To consolidate private student loans or not to...
That is the question. This question popped up on several mailing lists with no direct answer. Here is what I'm doing:
Amidst special offers to consolidate, I am not going to.
NYU had a deal with Citibank (private student loans) to offer prime minus 1%, without it ever to exceed 8.25% or 8.5%. I believe if you consolidate your loan, you loose that offer. So anyway, I just called Sallie Mae with one of their special offer coupon codes, waited 15 minutes to talk to a rep, who told me that if I consolidated the loans, the interest rate would be between 7.75% to - 14.25% (yikes!), depending on your credit. ARE THEY KIDDING? I thought consolidation was to bump the interest lower, kind of like taking out a second mortgage. 14.25% is like not taking a loan out, and just using your credit card to pay for school, jeez, at least you could get 100,000 frequent flyer miles if you use a rewards credit card. 7.75% is if you have good credit. So I told that rep, look my interest rates are 7.25%, why would I want to use your service? And continued to tell her that Citibank offers a consolidation deal where it's prime minus .5% if you consolidate with them AND register to pay online, and then after 36 months of paying they know off another .5%. And she said that Sallie Mae doesn't do offer incentives like that. Also, don't go through the process of applying to see what rate you get because they do a credit check (similar to applying for a credit card), which adversely affects your credit score. What ever happened to the story that broke out about all these loan officers of various schools getting incentives from Citibank? I thought Citibank Student Loan Corporation was going to pay $33.7 billion to 2 million students. When is that schedule to happen? I called Sallie Mae (who was involved in that scandal), and of course the reps outsourced to India, didn't really know anything about that story. How convenient...
Reading the FINE PRINT:
-If you want to consolidate your loans to have one payment each month.
-It want to reduce your monthly payment amounts (but you'll end up paying your loan longer and more).
-Sacrificing the NYU deal that was made with Citibank (prime minus 1% capped at 8.5%).
-You might have 2 or 3 payments, but if you're organized, this shouldn't bother you. You have to write out a separate check for each loan. Don't assume that you can add your loan amounts with Citibank, your payment will just go to one loan and not the others, then you'll incur late fees. Just kind of view these annoyances as micro payments.

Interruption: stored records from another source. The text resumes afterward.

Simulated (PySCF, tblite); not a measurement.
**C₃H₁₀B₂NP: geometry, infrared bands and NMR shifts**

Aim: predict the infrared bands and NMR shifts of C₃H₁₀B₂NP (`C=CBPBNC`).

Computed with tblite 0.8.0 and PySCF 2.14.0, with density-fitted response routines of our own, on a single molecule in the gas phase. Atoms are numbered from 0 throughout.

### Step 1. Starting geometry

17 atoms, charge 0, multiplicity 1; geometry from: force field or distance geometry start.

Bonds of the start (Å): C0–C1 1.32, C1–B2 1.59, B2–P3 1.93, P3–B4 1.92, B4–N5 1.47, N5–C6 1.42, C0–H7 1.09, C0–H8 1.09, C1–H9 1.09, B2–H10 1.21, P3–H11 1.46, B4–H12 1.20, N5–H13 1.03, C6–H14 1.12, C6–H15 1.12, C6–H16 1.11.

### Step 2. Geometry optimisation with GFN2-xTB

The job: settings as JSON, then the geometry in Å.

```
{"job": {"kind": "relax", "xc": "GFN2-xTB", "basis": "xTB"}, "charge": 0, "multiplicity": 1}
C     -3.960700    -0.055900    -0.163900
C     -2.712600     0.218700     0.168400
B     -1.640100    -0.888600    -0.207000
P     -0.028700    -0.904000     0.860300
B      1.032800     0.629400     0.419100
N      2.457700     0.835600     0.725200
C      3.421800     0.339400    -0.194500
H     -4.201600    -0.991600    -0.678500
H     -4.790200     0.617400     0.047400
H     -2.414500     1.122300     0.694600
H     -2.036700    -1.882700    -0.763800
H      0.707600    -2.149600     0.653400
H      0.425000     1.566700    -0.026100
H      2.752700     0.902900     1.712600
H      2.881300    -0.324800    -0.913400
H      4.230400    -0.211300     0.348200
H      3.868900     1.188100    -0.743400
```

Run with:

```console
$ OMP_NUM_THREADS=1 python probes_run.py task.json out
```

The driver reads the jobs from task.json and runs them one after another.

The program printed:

Interesting story about Citigroup, CEO, Charles Prince, resigns after emergency meeting, but don't feel sorry for him because he gets to take part of our loan money home, specifically this amount:
$87 million on top of the roughly $53.1 million in pay he took home in the last four years... plus a pension worth $1.74 million and another one million stock options (estimated at $4 million).
Why this sloth should be skewered? He spins and wins his yacht. Funny that the New York Times link named this file 02jabba. Does that name coincide with Jabba, the Hutt because he kind of looks like Jabba anyway.
Wouldn't it be neat if Michael Moore did a documentary on privatizing student loans?